The thermal annealing of the 3D carbon structures is an effective tool to improve and design the thermal and electrical properties of these materials. The graphitization of the several carbon pieces leads to large carbon layers, which was analyzed via TEM and Raman techniques. The measurement of the electrical conductivity is an effective method to analyze the influence of the healing progress on the properties of these structures, as shown in Figure 4. It shows, that with an increase in the electrical conductivity is associated with the treatment temperature. The untreated samples have an electrical conductivity of 7.7 S/m. The treatment increases the electrical conductivity from 9.4 S/m up to 23.86 S/m for temperature at 1600°C to 2200°C.
Figure 4. Dependency of the electrical conductivity of the treatment temperature.
The significant increase of the electrical conductivity by annealing at 2200°C can being explained by the improved connection of the graphitic layers between the individual globular structures at the sintering necks to global connected graphitic layers which confirms the previously created model of the graphitization process based on the TEM and Raman observations.

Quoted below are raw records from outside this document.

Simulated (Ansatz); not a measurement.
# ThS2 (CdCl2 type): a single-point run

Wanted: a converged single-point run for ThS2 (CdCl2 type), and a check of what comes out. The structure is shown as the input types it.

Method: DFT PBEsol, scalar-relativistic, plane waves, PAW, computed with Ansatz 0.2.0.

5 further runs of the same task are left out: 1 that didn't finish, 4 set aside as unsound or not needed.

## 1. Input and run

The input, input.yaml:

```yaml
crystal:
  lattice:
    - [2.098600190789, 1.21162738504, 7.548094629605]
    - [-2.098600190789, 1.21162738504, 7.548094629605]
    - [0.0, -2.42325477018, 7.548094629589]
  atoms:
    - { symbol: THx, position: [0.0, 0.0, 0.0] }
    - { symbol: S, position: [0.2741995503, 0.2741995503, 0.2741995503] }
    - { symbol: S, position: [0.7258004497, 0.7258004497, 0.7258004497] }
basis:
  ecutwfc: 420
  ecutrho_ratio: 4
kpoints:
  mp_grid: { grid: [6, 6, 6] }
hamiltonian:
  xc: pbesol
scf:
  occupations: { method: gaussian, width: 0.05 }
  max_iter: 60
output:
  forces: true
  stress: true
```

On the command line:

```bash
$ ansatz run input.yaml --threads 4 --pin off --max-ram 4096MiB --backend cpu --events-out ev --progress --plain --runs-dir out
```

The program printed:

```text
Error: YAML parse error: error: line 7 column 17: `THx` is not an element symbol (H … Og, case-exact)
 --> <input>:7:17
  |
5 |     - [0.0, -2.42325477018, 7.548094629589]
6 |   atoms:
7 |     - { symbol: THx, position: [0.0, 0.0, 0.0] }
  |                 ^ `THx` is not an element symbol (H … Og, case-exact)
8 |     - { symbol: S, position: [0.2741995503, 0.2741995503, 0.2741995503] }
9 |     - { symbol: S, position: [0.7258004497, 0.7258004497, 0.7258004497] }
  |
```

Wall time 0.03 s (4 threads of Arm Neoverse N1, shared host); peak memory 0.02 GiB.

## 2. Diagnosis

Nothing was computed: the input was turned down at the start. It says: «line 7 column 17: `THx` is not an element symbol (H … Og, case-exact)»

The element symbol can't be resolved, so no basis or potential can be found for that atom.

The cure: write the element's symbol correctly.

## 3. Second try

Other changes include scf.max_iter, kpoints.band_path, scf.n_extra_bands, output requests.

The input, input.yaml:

Additionally, the influence of the structural reorientation of the graphitic layers was investigated by using the TGA technique, as Figure 5 shows. Up to a temperature of ~550°C for the untreated and 700°C for the treated carbon aerogel no oxidation takes place. The improvement of the oxidation temperature can be explained by the healing of the graphitic layers by joining them into continuous graphitic bands. The oxidation temperature could be increased from 700°C for the untreated carbon aerogel up to ~770°C for the treated samples, which means an increase of 10%. The results from the measurements of the temperature stability are in good agreement with those of the TEM images and the Raman spectra. Due to the reduction of edges and corner effects, atmospheric oxygen cannot attack the surface when the structures are oxidized. Only by splitting the carbon bond at higher temperatures a thermal oxidation is possible. A further increase of the temperature treatment of more than 1600°C has no significant effect on temperature stability. So, that already 1600°C is enough to generate an optimal improvement. A further increase in the oxidation temperature with increasing of the annealing temperature does not take place due to the already formed graphitic layers. Because of the global crosslinking of the graphitic layers at process temperatures higher than 2000°C. The mass increase from a temperature between 700°C for the untreated and respectively 800°C for the treated samples can be explained by the oxidation of the Zn residue to ZnO.
Figure 5. TGA spectra of the globular carbon structure dependent on the annealing temperature.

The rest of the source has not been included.